I felt so happy a couple of weeks ago shopping at a new gorcery store I discovered, "Q" Market that is a Pesian market...that there is a whole substantial culture of Persians here in Los Angeles.  I felt that it added to the over-all strength of our city if having communities like that were viewed as allies instead of enemies (our federal government views Persians living in Iran as our enemy).  I realize that things like that can easily go either way, but my current view is that if people from Iran chose to move HERE, they must have something very much in common with us, and that is wanting freedom and opportunity.  I know that many freedom seekers from other countries end up ruining freedom for us by voting the only way they knew back home, but still, we can hope that ultimately they will come to understand and appreciate what is really freedom.

 

I understand that there is something like 2,200 different languages being spoken in Los Angeles!  I couldn't list that many language names, let alone know where they all come from!  But it is fascianting to contemplate.  There could be a ton of growth and personal expansion combined within that many different cultures, or else it would lead to the worst example of the Tower of Babel and we all would end up killing each other instead of learning from each other.  It could go either way.  But at least from the point of view of this poet, there is a good chance of becomming enhanced.

 

There is a lot more that I can say based on that poem, but I will just add one more that is down to earth.  I had an uncle who had condos in three places, California, Sweden, and Finland, and business affairs in Denmark, Switzerland, and France.  I was the executor of his state, so when he died, I moved to Sweden to administer his affairs in Stockholm and Helsini. I was living in Sweden for severeal months (and several trips) without knowing a word of Swedish (HE never learned it!).  Almost every Swede past middle school can speak English fluently, which was a great advantage for me working there.

 

While not having to know Swedish made it easier for me to do the work there, this also made it so I had no pressure to learn some of the language.  This put me "outside" of understanding the Swedish language, and not having a positive view of it.  It looked ugly in print and of course, was meaningless noise when spoken.

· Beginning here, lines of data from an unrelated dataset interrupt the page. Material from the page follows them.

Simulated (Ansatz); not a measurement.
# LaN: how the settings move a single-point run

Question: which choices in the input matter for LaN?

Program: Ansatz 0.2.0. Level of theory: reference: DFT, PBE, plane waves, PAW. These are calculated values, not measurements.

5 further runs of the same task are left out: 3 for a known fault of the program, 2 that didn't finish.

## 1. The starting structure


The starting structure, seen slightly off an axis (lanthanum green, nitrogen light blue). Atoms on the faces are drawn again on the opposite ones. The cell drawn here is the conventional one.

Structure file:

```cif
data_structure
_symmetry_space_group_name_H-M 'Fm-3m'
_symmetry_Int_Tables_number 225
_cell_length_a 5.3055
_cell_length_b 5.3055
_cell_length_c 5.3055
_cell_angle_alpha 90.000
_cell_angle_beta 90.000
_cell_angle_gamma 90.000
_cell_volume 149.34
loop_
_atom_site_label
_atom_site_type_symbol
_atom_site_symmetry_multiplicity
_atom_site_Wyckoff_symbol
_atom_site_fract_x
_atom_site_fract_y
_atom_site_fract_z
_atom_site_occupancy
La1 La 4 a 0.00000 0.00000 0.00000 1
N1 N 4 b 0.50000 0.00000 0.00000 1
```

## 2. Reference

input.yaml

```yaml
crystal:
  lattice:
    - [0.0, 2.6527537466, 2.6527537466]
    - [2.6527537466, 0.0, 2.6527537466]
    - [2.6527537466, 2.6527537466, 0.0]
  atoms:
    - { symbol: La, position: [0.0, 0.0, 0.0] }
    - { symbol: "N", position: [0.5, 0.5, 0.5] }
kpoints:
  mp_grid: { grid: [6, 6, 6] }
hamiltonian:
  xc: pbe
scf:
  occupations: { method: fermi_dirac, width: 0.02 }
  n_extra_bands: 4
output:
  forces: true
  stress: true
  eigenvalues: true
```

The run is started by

However, one lucky day I was riding the tunnelba (the Swedish subway) from downtown Stockholm to the area where my uncle's condo building was, and I saw an advertisement posted on the wall in front of the carriage I was in.  I was an ad for a woman's bath product and showed a beautiful woman in a bathtub, holding up a lily flower.  I saw the world "lilje" on the advertisement and coubled that with the picture of the flower made me think that "lilje" meant "lily".  I pulled out my Swedish/English dictionary and saw that "lilje" meant "lily of the flower" ("lila" mean "lily"). Suddenly, the language wasn't so ugly, now!

 

I got off the subway at my stop and marveled that the name of that subway stop was "Liljeholmen". So there was that lily again, what must "holmen" mean?  The dictionary said "harbors", so the name of my subway stop was "Lily Harbors"...another beatiful name, and this stop was right along a series of harbors!

 

So now that I knew that "holmen" meant "harbors", so the whole name of the city, "Stockholm", must have something to do with harbors.  Well, "holmen" is hardors and "holm" is one harbor, and looking up "stock" revealed that stock is Swedish for "lumber".  Ah ha, the name of the city is Lumber Harbor, so clearly that was that city's first claim to fame, and, in fact, logging and boat making was a major industry and so trees would be cut down from the northern forests and floated down the waterways by the hundreds and gathering up in Stockholm for building things.

 

As I walked up the hill from the harbor to my Uncle's condo, I looked at the street name, yet another formerly ugly looking name:  "Grenljusbacken".  My handy dictionary helped me deciper that name.  "Gren" is a light, like a lit candle.  Grenljus is a partiucular lighted candle, the Christmas lights that the Swedes put in every window during the Christmas season.  And "backen" means "up a hill".  So my Uncle's street name was "Christmas lights in a window going up hill".  And only a few days later I had gone down to Stockholm for some errands, and by the time I was coming back home, I was walking up hill after dark, and I saw first hand all the Christmas lights glistening in the windows as I walked up hill:  Granljusbacken!

 

From then on, Swedish was one of the most beautiful languages ever.  I frequently had my nose in my Swedish/English translater book, what does this mean, what is this place really called, making the whole place a wonder.  I really recommend this exercise to anyone who is going to any non-English speaking place...the treat you will enjoy will be that much deeper.  And becaue of that, you will start to think and understand how they see things, and you will love them for the beautiful people they really are.